(2^n+1)/3
Gottfried Helms
Annette.Warlich at t-online.de
Mon May 23 20:20:36 CEST 2005
Am 20.05.05 08:50 schrieb kohmoto:
>
> Hello, Seqfans
> Once I realized that if M_n is a Mersenne prime then (M_n+2)/3 is
> also prime. 2<n
> And I knew that it is called "Bateman and Shefridge and Wagstaff's
> conjecture ".
> Does anyone know the exact description of it?
>
> %I A000001
> %S A000001 3, 11, 43, 2731, 43691
> %N A000001 (M_n+2)/3. Where M_n is Mersenne prime 2^n-1.

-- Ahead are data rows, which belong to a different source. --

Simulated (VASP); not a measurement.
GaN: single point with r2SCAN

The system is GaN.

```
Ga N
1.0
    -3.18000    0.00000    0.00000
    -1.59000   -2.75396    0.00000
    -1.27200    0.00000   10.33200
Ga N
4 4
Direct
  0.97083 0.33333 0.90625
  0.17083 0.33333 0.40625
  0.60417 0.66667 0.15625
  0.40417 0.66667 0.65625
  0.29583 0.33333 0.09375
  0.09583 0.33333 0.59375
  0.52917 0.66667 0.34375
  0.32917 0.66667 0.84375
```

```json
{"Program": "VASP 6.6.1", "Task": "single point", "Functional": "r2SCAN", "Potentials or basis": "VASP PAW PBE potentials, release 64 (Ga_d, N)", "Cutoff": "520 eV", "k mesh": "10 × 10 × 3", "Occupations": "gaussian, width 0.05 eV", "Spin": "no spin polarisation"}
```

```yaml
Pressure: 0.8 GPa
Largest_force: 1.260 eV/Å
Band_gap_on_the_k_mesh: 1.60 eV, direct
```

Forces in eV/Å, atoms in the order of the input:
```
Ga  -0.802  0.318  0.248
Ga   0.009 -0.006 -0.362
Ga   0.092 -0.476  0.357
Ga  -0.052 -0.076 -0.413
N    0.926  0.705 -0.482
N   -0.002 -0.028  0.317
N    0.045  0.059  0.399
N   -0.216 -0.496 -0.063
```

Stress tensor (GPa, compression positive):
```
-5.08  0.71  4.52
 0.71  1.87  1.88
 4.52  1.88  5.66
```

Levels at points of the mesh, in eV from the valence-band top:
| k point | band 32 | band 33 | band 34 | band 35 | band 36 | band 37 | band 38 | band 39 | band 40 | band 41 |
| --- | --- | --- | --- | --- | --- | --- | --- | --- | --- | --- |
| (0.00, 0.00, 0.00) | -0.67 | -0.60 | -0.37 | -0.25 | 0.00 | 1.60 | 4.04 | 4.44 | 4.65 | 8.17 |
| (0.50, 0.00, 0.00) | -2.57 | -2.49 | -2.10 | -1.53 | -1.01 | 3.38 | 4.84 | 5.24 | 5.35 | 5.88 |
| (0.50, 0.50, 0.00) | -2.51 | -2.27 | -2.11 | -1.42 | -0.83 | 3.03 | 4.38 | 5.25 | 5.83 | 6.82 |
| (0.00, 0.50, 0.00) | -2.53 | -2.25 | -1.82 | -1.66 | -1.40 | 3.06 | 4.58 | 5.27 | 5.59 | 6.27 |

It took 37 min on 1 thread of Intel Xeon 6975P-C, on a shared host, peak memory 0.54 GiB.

> %C A000001 If "Bateman and Shefridge and Wagstaff's conjecture " is
> true, then all terms of the sequence becomes primes.
> %O A000001 3,1
> %Y A000001 A000668
> %K A000001 nonn
> %A A000001 Yasutoshi Kohmoto (zbi74583 at boat.zero.ad.jp)
>
>
>
Hi Yasutoshi -
I apologize for my previous postings, they were not much helpful
and may have seem to be not focused to your question, when I reread
them again.
What I was trying was to be helpful with a line of arguments,
which were related to
http://www.research.att.com/cgi-bin/access.cgi/as/njas/sequences/eisA.cgi?Anum=A007733
the sequence of the residues of n'th powers of 2 (modulo n) , which seemed
promising.
On the net a few days ago I found a fully explicite discussion of
that idea, applied to some number-theory-problems in the same manner, as I
tried to develop recently.
see http://www.dybot.com/numbers/sqfree.htm
Unfortunately, this path does actually *not* give a decisive help to get
nearer to a confirmation or disconfirmation of your observation,- conversely
your (resp. the Batesman-et-al-) conjecture is independent to the current
observations which were made when applying and analyzing that (unfortunately
incomplete) apparatus:
it is equivalent to a question whether unique *even* cycle-lengthes exist,
(which are also connected to mersenne-primes).
Nearly all that relevant observations and current assumptions still need
rigid proofs, so that optimistic postings of mine were also misleading.